Clive Thompson

Transcript

As a child growing up in Toronto of the 1970s and 80s, Clive Thompson became fascinated with the first “home computers”—the ones you plugged into your TV, like the Commodore 64, and programmed using BASIC. He was hooked, spending hours writing video games, music programs, and simple forms of artificial intelligence. The obsession stuck with him, even as he went to the University of Toronto to study poetry and political science. When he became a magazine writer in the 1990s, the Internet erupted into the mainstream, and he began reporting on how digital tools—everything from email to digital photography to instant messaging—was changing society.

Clive started out pessimistic about the impact of the Internet on life. He worried, like many social critics before him, that society and civility would fall off a cliff. But over the next twenty years he realized that when everyday people were given remarkable powers of self-expression on a global scale, amazing things happened more often than not: Wikipedia, YouTube “response” conversations, collaborative art, crazy new forms of writing like TV recaps, collaborative problem-solving, and the ESP-like awareness that comes from the status-update universe.

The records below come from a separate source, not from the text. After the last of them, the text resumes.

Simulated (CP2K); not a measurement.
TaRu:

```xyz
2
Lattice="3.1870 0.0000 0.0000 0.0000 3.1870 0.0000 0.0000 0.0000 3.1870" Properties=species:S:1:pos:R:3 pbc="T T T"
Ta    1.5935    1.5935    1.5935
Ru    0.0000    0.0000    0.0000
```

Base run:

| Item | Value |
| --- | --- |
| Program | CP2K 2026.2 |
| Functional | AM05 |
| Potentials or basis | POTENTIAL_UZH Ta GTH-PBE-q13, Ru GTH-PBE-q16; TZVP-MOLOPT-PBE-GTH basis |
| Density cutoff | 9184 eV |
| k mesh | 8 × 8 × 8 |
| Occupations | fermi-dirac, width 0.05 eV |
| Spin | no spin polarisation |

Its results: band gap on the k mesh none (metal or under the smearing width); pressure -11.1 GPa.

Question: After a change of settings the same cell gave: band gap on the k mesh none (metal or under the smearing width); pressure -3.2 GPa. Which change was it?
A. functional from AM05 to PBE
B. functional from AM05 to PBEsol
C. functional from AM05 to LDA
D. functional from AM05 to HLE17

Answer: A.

Today, Thompson is one of the most prominent technology writers, respected for doing deeply-reported, long-form magazine stories that get beyond headlines and harness the insights of science, literature, history and philosophy. He specializes in writing not merely on the inventors of technologies, but about how everyday people use them—often quite unpredictably. In addition to the New York Times Magazine and Wired, he writes for Mother Jones and Smithsonian. He is one of the longest-running bloggers, having launched his science-and-tech blogCollision Detection since 2002. In his spare time he’s also a musician, performing in The Delorean Sisters and writing original music as part of the duo Cove. He is married and lives in Brooklyn with his two children.